Intelligence is not only the ability to reason; it is also the ability to find relevant material in memory and to deploy attention when needed.Daniel Kahneman, Thinking, Fast and Slow
Without knowledge, it's hard to be curious. We need reference points to make connections and inspire deeper thinking.
Give a teenager a car and a detailed Google Map, but unless they've got some training, they are going to increase the likelihood of an accident.
Give a kid some crayons and some looseleaf paper, but without any guidance on how to draw, the results will be comically abysmal.
Experience puts the bones in the goose. It is only then can we teach ourselves to be safer and more creative.
We’re all created equal but we’re not all experts.
Experts are the hedgehogs, the servants; they do one thing well. They’re indispensable like doctors. Yet, the internet came along and unleashed a free for all of know-it-alls.
Our friends and family members, even ourselves, opine on subjects where we have voice but no mastery, not even of the fundamentals. We’ve given people a microphone, a platform, and they produce garbage, demonstrate ignorance, and bask in mediocrity.
Says Tom Nichols in his new book The Death of Expertise: The Campaign Against Established Knowledge and Why it Matters:
“Having equal rights does not mean having equal talents, equal abilities, or equal knowledge. It assuredly does not mean that ‘everyone’s opinion about anything is as good as anyone else’s.’ And yet, this is now enshrined as the credo of a fair number of people despite being obvious nonsense.”

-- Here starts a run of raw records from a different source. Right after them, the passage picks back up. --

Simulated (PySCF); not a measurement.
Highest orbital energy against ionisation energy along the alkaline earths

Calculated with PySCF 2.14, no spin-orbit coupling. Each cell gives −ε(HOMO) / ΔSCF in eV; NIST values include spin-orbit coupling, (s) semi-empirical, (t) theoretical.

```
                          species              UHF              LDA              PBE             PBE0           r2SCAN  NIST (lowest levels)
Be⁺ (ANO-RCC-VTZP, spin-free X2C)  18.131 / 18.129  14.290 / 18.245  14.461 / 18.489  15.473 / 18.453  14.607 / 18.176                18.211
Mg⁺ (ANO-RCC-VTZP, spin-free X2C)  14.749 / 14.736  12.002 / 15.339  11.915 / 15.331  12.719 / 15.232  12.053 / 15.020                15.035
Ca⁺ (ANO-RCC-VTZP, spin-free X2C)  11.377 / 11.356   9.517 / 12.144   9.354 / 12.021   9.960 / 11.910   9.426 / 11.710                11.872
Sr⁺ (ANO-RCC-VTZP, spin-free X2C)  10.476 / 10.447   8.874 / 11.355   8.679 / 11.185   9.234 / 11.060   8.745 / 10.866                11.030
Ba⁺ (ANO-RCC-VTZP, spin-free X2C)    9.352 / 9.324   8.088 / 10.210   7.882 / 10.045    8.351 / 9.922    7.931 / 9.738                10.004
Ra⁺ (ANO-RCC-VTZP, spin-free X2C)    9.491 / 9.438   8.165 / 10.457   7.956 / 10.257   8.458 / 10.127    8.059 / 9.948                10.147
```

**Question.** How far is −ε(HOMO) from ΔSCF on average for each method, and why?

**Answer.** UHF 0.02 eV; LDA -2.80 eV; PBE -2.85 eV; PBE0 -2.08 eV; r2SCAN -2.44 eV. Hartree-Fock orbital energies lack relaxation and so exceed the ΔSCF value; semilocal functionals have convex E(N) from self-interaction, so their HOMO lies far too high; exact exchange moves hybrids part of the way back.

We need practicians. We need the ideas. But we really need people we can trust. It’s no surprise that our experts are usually the ones with most humility and eagerness to learn.
Generalists know a little bit of something about everything. They are curious and use their vast references to combine ideas. Generalists make good cratediggers.
But when it comes to goal-setting, generalists tend to be depressed. They struggle to specify exactly what they want and instead opt for the abstract.
Meanwhile, specialists excel at doing one thing. They tend to be confident yet defined. They only know what they know right now and can only see something as it long it connects back to their area of expertise. This is why accountants are matter-of-fact thinkers and creators can't justify formulas.
The reality is that one has to be both expert and liberal arts student. The world admires interesting people with just enough flair for a good conversation.
Good knowledge is half-baked. It’s fragile enough to manipulate yet purposeful enough to help make decisions.
A world of facts is too predictable. Facts affirm the right way to go yet impede the will to experiment and try something different.
Why repeat the same old things even if they work? The canvass starts blank because everything deserves to be explored.